Summary¶
- Vector Error Correction Model (VECM) is specifically used for analyzing cointegrated time series that are first-order integrated, I($1$).
- VECM is builds on the concept of cointegration, i.e., each time series might be I($1$), and certain linear combinations of them are stationary, I($0$).
- VECM is derived from a reduced-form VAR in levels when the data is cointegrated
- VECM includes an error correction term that reflects the deviation from the lagged long-run average or "equilibrium"
VECM¶
Suppose $\mathbf{y}_t$ is a VAR($p$) with I($1$), possibly cointegrated, variables in levels, then
\begin{gather*} \Delta \mathbf{y}_t = \boldsymbol{\Pi} \mathbf{y}_{t-1} + \sum_{h=1}^{p-1} \boldsymbol{\Gamma}_h \Delta \mathbf{y}_{t-h} + \boldsymbol{\upsilon}_t \end{gather*}
$\Delta \mathbf{y}_t$ is the first difference of a vector of $n$ non-stationary, I($1$), variables, making them stationary. $\sum_{h=1}^{p-1} \boldsymbol{\Gamma}_h \Delta \mathbf{y}_{t-h}$ captures the short-run dynamics of the system, and $\boldsymbol{\upsilon}_t$ is a vector of white noise errors.

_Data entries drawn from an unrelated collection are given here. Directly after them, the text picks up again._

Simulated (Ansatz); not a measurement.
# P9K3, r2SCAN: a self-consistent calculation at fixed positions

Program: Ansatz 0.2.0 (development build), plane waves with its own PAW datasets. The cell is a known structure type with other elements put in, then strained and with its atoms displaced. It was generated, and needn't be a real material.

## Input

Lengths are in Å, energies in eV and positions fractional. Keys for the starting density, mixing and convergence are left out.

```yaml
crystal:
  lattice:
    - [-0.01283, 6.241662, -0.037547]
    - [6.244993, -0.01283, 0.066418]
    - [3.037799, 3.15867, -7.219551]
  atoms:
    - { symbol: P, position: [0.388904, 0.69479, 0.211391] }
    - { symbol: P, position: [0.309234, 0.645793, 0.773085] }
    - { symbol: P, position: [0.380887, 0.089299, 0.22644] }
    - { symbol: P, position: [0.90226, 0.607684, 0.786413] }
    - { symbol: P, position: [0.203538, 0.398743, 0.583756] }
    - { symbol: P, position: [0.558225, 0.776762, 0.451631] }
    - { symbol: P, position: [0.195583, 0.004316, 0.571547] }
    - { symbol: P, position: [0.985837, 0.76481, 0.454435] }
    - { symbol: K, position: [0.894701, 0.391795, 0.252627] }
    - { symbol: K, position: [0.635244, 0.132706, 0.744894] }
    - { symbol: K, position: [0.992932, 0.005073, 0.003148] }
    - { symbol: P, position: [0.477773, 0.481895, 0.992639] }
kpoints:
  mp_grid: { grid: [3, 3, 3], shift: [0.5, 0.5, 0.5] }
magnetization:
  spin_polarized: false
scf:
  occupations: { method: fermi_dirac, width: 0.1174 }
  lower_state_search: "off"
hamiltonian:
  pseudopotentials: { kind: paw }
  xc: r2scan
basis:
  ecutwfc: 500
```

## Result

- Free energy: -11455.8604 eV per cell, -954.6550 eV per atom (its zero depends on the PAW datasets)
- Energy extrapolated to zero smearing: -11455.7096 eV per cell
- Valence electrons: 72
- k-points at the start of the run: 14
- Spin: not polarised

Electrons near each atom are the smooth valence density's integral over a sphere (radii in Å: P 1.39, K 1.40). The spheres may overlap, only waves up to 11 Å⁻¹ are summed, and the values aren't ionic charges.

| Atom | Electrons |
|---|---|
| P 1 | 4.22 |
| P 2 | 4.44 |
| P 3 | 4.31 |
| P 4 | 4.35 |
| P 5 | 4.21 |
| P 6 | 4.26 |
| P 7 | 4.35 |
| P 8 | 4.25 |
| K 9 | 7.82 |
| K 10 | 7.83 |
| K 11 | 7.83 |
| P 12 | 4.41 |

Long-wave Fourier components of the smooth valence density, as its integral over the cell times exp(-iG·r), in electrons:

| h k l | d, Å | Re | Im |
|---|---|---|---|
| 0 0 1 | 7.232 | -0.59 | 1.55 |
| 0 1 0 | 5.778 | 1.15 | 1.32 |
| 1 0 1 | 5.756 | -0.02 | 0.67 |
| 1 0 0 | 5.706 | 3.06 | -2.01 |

$\boldsymbol{\Pi} \mathbf{y}_{t-1}$ is the error correction term, i.e., the long-run equilibrium relationship between variables in levels, where $\boldsymbol{\Pi}$ is the cointegration structure.
- If $\boldsymbol{\Pi} = \boldsymbol{0}$, there is no cointegration and no need for VECM.
- If $\boldsymbol{\Pi}$ has reduced rank, $r < n$, then $\boldsymbol{\Pi} = \boldsymbol{\alpha} \boldsymbol{\beta}'$, where:
- $\boldsymbol{\beta}_{n \times r}$ is a matrix of cointegrating vectors.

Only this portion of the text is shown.